Military pay; promotions; nonselection for promotion; selection boards without Reserve membership; correction boards; back active duty pay; retired pay. — On February 15, 1980 the court entered the following order:
George M. Beasley, III, with whom was Assistant Attorney General Alice Daniel, for defendant. Before Davis, Judge, Presiding, Kunzig and Bennett, Judges.This military pay claim is before the court on motions for summary judgment. Plaintiff claims the right of reinstatement to active duty in his rank as an Army major with back pay and allowances. His service as a Reserve officer on extended active duty was terminated on October 21, 1975. The reason for termination was plaintiffs nonselection for promotion to the grade of temporary lieutenant colonel (AUS) by selection boards convened in 1974 and 1975. These boards included no Reserve officers among their membership, contrary to the explicit requirement of 10 U.S.C. § 266(a) (1976), Department of Defense Instruction No. 1205.4 (June 23, 1959), and AR 624-100, ¶ 16b(5). Plaintiff thereafter remained on active duty in an enlisted status as a staff sergeant, E-6, and was so serving at the time he filed his petition on September 2, 1977.

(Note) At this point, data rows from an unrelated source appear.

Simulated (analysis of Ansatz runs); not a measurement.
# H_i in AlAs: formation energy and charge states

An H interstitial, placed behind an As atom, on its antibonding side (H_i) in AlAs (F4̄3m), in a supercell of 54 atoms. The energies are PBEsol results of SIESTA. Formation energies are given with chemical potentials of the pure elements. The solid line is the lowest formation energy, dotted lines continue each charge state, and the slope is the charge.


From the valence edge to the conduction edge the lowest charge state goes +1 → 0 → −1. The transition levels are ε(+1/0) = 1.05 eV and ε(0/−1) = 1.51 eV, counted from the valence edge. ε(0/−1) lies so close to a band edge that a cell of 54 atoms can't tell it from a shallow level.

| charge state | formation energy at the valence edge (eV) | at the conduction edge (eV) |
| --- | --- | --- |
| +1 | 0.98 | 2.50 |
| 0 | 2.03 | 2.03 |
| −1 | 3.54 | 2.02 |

On January 27, 1976, the Secretary of the Army ordered new properly constituted boards appointed to consider for promotion all officers who had been considered by the improperly constituted boards. The first new board met to consider plaintiff in May 1976. It did not promote plaintiff. The second newly constituted board met to consider plaintiff on September 17, 1976. This second board did not select plaintiff for promotion. These two relook boards were set up by the Secretary as a consequence of a recommendation by the Army Board for Correction of Military Records which found that the original boards without Reserve membership were improperly constituted and their determinations were an injustice to Reserve officers. The action of the reconstituted boards was reported to the ABCMR for final action on plaintiffs application for relief. On December 14, 1976, plaintiff was notified that his application had been denied by the ABCMR. In the meantime, on July 1, 1976, plaintiff completed 18 years of continuous active service in the Army, since he was entitled to credit for constructive service until a new release date after final relook board action or until retirement if that is sooner, as *652here. The significance of constructive credit is that on July 1, 1976, plaintiff reached the 18-year sanctuary zone and was entitled to remain in the military service as a major, AUS, until he earned 20 years of active service and could retire as a major. 10 U.S.C. §§ 1163(d), 3911, 3926, 3991 (1976). Plaintiff claims back pay representing the difference in pay between pay grade 0-4, as a major, and E-6, staff sergeant, from October 21, 1975, to date of judgment. We assume that plaintiff is now retired, his claim having been suspended while a test case was litigated, and we therefore hold him entitled to back pay and allowances only from the date of termination until he reached his 20 creditable years of service for retirement as an officer and subject to the aforesaid offset for his enlisted salary and allowances. During this period he is deemed by the court to be constructively reinstated to the grade of major on active duty. After the date of his retirement, a date not before the court, he is entitled to retired back pay as an officer, to date of judgment, and to continue on the retired rolls thereafter. His retired back pay will be reduced by what he has already drawn as a retired enlistee.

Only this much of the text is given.